The promise of critical reflection: promises and contradictions, Brookfield, 2009
• It is not thinking hard on a subject But:
1. questioning the power relationships
2. it assumes that small issues between minority struggles of equality exist in the wider world.
3. It takes its focus on challenging set hegemonic practice power dynamics
4. assuming that those forces that may be in our best interest may be working against us.
5. There is I believe a link to the post modern here. The methodology of pragmatist construction varies a point of view between person and context. Each viewer sees through their own constructed lens.
• CT is grounded on three core assumptions that : 1 the world be being democratic is unequal with all the issues and problems that exist in a democracy. 2.The system is perceived as normal and this seen as a self protecting system not to be challenged. 3. That CT is a challenge to that system and a prelude to changing it.
• Bourdieu- 1977, our way of understanding the world, our “habitus” our constructed reality through our own experience and context. The cultural capital we bring especially pertinent in art education.
• Raymond Williams 1977 goes on in the same manner as Bourdieu that we are shaped products of our, social habits, cultural forms, these legitimise political, educational structures. That represents the order of things. Again the main issue when judging success within art students comes down to this in my context.
• A wonderful phrase ‘the subtlety of hegemony is that it becomes deeply embedded part of the cultural air we breathe’. In the fabric.
• The conspiracy of normal.
• The dark side to the sense of vocation, social workers- exploited and manipulated. Vocation becomes hegemonic when workers are given extra responsibility, duties far exceed their energy and capacities, it destroys health and relationships. This is the private school, you must do more, you are judged on your last mistake, how late you go home, how early you arrive the next day, the prestige of the teams you coach, the extra student competitions, the rehearsals, excursions, galley student exhibitions, I’m so tired, I worked so hard on the weekend, my paperwork is huge, ,,,on and on the badge of honour. Not once is there ever a comment on the quality and effectiveness of vocation.

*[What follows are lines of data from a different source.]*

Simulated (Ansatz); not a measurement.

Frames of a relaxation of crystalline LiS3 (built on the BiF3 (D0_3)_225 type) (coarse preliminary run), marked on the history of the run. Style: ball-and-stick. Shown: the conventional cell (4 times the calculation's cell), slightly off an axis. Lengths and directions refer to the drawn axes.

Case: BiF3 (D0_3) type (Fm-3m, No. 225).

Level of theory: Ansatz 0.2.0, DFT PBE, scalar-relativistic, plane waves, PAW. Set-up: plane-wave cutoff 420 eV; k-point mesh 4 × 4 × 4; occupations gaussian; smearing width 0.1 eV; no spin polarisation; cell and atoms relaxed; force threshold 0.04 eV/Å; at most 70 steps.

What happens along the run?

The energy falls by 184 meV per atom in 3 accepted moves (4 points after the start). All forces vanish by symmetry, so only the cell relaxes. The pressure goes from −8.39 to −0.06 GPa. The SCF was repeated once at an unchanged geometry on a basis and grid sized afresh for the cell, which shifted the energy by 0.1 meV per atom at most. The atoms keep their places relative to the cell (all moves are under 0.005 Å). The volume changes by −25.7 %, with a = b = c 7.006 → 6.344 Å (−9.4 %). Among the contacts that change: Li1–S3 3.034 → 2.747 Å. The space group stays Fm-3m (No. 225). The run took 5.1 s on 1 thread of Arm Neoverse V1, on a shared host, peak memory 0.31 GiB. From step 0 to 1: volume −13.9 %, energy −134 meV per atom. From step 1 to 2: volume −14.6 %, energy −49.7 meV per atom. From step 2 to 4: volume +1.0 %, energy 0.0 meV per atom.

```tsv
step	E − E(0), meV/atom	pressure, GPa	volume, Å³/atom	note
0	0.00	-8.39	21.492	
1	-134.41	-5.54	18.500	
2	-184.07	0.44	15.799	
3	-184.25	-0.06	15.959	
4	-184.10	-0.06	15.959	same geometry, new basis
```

A passage that illustrates the danger of inbred cultures within schools.
Notes on a scandal.
This passage from notes on a scandal by Zoë Heller page 16, illustrates my concern at my arrival at my present school 2005 where old boys were the continuation of a culture of mediocrity and misogyny. The danger of a culture that does nothing but reproduce itself is nothing if not dangerous and against anything this unit tries to explore.
“But the truth is, St George’s alumni make exceptionally poor teachers. Its not that they don’t know anything about anything(which they don’t.) Or even that they are complacent about their ignorance. (I once heard Elaine blithely identifying Boris Yeltsin as ‘the Russian who doesn’t have a thingy on his head’.) The real issue is one of personality. Invariably, pupils who come back to teach at St Georges are emotionally suspect characters-people who have summarised that the world is a frightening place and who have responded by simply staying put. They’ll never have to try going home again because they’re never going to leave. I have a vision sometimes of the pupils of these ex-pupils producing more ex-pupils who return to St Georges as teachers, and so on. It would take only a couple of generations for the school to become entirely populated by dolts.’